This data-driven story synthesized several gigabytes of data with a compelling narrative: We uncovered a shocking record of shoddy living conditions which targeted the poorest tenants, conditions so dangerous that they resulted in the death of an infant.
Data and investigative reporter Aaron Mendelson found mega-landlord Mike Nijjar by analyzing eviction data. In doing so, he noticed the same property owners’ names popping up again and again. He then used California Secretary of State data on business entities to identify a web of more than 170 companies connected to Nijjar. Armed with that information, Mendelson was able to query several counties’ assessor data and identify a business with 16,000 units, 4,400 properties and $1.3 billion in real estate.
This extensive data reporting helped orient shoe-leather reporting. After identifying Nijjar’s businesses in databases, we reviewed thousands of pages of court filings to build a picture of how his businesses operated. This led us to a number of depositions in which Nijjar and his associates described their business philosophy. They showed a massive enterprise fed by unreturned security deposits, strictly enforced late fees and a system designed to efficiently evict tenants. (According to experts we interviewed, landlording in low-income areas can be more profitable than renting in wealthier neighborhoods.)
Data reporting also guided the formation of the narrative and identification of characters whose stories substantiated the data’s findings.The analysis of eviction data led to the River Glen apartment complex in San Bernardino, Calif., a Nijjar-linked property that had ejected dozens of renters in recent years. Tenants there detailed their struggles with paying rent, getting maintenance done and staying safe. One tenant, interviewed twice during the reporting phase, was tragically shot and killed in the complex’s parking lot.

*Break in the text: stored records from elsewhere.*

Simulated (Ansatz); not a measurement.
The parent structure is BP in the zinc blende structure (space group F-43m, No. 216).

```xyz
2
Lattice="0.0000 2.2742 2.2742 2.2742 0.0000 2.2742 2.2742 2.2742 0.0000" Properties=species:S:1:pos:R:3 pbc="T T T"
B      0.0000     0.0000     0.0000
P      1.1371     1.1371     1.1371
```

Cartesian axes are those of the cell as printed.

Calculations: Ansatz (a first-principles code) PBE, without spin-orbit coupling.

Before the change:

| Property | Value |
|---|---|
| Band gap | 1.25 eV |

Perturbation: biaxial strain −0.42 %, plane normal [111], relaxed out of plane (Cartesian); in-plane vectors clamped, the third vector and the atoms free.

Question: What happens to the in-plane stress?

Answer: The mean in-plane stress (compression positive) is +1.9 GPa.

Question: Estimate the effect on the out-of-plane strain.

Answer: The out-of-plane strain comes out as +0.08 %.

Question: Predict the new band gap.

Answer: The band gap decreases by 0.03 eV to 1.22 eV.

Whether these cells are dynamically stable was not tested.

Data reporting — particularly the 170+ entity names and the 4,400 parcels identified — also enabled us to file FOIA requests for code enforcement reports in cities, sometimes hundreds of miles apart, which documented the same issues again and again: black mold, roaches, collapsing roofs, bedbugs.
These reports also helped us unearth the incident at the heart of the story: the death of a five-month-old girl at a trailer park. A Nijjar-linked company rented her family a trailer that it had not secured a permit for. The unit had no smoke or carbon monoxide detectors, and problems with electrical wiring had been documented at the park. That negligence led to a fire that engulfed the trailer on a cold winter night that killed baby Jenica Lozano. Prosecutors and real estate regulators took action, but Mike Nijjar remains in business.
Mike Nijjar and his business were essentially unheard of prior to the publication of this story. He was sometimes complained about on Yelp, but he was almost never covered by the media. Through exhaustive data crunching, geospatial analysis, records requests and interviews, LAist was able to shed light on the sinister side of California’s housing crisis.